This post is spurred by watching a young woman speaking out about gun control. Emma Gonzalez, a senior at Marjory Stoneman Douglas High School, addressed a gun control rally on Saturday in Florida, days after a gunman entered her school and killed 17 people.
Whatever your political beliefs and ideas around gun control, this is not a post about whether it is right or wrong. The purpose of this post is to take a deeper look at her actions and what we can learn and how it can help us to show up as better leaders and role models in the workplace, at home, and in the community.
Think about the direction our world is going. The leaders in industry are leaving behind them a massive wake of nothing. They are in the crest of their careers and within the next two decades they will be looking for their exit strategies. That leaves who on the bench? Yes…. you guessed it. Us.
There’s a gap. And we must fill the gap. We will be the new leaders. And we’ve got to be prepared to step into their shoes and take business and technology and education and politics forward.
The tragedy is that not many people feel equipped to step into leadership today. The workplace doesn’t adequately train us. Education doesn’t adequately prepare us. That’s the #1 reason I ventured into training and disrupting that world- because I want to empower people to lead with more skill and more heart. Quite simply, the old way is no longer working anymore.
When there are some people in the world- whether in business, on the global political stage, or within our home or community- who are doing things that are unethical, they don’t have our best interests at heart, they are not listening to us and asking what we want. They are not standing behind their business, we’ve got to speak up.
But we don’t always, do we?
How many times have you caught yourself saying – or heard someone else say:
‘(S)he’s the boss. It’s out of my control.’
‘I’m just keep my head down and doing my job. I don’t want to get fired…’
‘What can l’il old me do? I’m just one small insignificant person.’
I get that the fear of losing your job is a reality for many people… but let’s get some perspective. Previous generations such as the abolitionists, the suffragettes, the leaders of the civil rights movements, and countless others stood up to power when faced with injustice so that we could live with the freedom we have today. They lived under much harsher times than most of us will ever experience. Lives are being lost in mass shootings all around the country and at what point will we stop turning a blind eye and decide enough is enough?

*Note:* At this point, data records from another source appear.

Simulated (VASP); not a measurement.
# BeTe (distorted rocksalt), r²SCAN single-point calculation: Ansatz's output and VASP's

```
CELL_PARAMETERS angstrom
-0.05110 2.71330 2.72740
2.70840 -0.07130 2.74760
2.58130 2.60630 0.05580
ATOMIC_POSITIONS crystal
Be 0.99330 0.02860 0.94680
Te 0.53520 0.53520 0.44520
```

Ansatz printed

“…put your feet in the right place, then stand firm.” -Abraham Lincoln
Millennials get so much bad rap for being fickle and not having loyalty, for wanting experiences instead of things, for being interested in “frivolous” pastimes like gaming and social media.
But let’s turn this logic on its head. Maybe they have a different standard for what they should be loyal to. They are cause-driven and care deeply about making a difference – and this young woman’s speech demonstrates this. It also shows that this generation are incredibly loyal- but not in a quiet subservient way – they are loyal to the highest values of truth and non-violence. This generation has fire and dynamism and they have every right to care deeply and to speak boldly because this is their time and this is the world they are inheriting.. . the world that Gen X’s like myself and Baby Boomers that came before me have created and are handing to them.
Millennials have every right to say ‘not on my watch’ and my question is why aren’t we also? Why are we so comfortable to sit back passively and believe we can’t create change if we are not in a position of power? It just takes one candle to light a room… and one candle to light a thousand more.
I believe there is a big difference between us saying ‘oh yeah… that shooting. Isn’t that terrible?’ and ‘What can I pro-actively to so that a tragedy like this doesn’t happen again?’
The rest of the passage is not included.